But, G=1/R, therefore

G/C = R/L <=> 1/RC = R/L <=> C = L

So, it appears that resistance is actually irrelevant. Am I missing something? Nikola 18:22, 15 November 2005 (UTC)

Of course I am. It's hard to work with slashes, so actually L/C=R^2. Resistance is relevant. Nikola 05:05, 22 January 2006 (UTC)

Also, G is not 1/R. R represents the series resistance per unit length; it's (approximately, ignoring G) what you'd get if you short-circuited one end of a length of cable, and measured the other end with an ohmmeter. G represents the shunt resistance; it's (approximately, ignoring R) what you'd get if you open-circuited the cable and repeated your measurement. They just happen to be expressible in the same units (ohms, or 1/ohms). It makes the math work out nicer to express the series resistance in ohms, and the shunt resistance in 1/ohms. —The preceding unsigned comment was added by 66.30.10.35 (talk • contribs) 17:01, 3 December 2006 (UTC).

R is the series resistance component in the equivalent circuit model of a non-ideal transmission line, and G is the shunt conductance in the same model. Physically, the R and the G arise due to completely different reasons: R is due to the small, yet finite, resistivity in the non-ideal metal conductor(s) of the line, whereas G is due to the small, yet again finite, conductivity of the non-ideal dielectric material between the metal conductor(s) of the line. Therefore, in a lossless transmission line, where the metal is a perfect conductor and the dielectric is a perfect insulator, the metal exhibits no resistivity and the dielectric exhibits no conductivity. Hence, the characteristic impedance of the lossless line reduces to Z0 = sqrt(L/C).

To look at it another way, the non-ideal metals and dielectrics that are used in transmission lines (which is practically the case) are the root cause of signal distortion, but by implementing Heaviside's condition distortionless transmission lines can be designed even with lossy materials.
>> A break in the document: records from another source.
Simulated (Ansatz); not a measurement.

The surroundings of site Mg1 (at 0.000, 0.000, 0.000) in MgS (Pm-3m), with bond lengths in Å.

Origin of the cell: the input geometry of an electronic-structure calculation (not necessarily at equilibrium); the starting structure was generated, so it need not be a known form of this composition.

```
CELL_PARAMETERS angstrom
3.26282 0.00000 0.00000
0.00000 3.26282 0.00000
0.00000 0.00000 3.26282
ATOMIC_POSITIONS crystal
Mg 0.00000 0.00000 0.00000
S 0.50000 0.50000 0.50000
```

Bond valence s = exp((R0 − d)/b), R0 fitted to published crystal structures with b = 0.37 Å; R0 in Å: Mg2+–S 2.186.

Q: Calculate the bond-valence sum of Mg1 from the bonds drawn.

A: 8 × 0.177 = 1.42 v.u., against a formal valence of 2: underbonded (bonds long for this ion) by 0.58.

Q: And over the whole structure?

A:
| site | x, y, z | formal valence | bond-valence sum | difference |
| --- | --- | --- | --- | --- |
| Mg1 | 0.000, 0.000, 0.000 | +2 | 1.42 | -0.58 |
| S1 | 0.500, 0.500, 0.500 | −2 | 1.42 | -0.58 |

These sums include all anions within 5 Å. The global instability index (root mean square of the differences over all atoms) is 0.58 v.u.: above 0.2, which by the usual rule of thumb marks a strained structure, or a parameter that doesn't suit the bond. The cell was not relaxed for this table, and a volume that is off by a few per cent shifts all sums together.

NOTE: I keep using the terms "lossy" and "lossless." "Lossy" simply means the transmission line has some R and/or G associated with it, and since any resistance when none is wanted (or conversely any conductance when non is wanted) results in loss of some of the energy of a signal, a signal propagating through a "lossy" transmission line will lose some energy. On the other hand a "lossless," i.e., perfect transmission line will cause no loss of signal energy.

Idunno271828 (talk) 09:25, 21 May 2008 (UTC)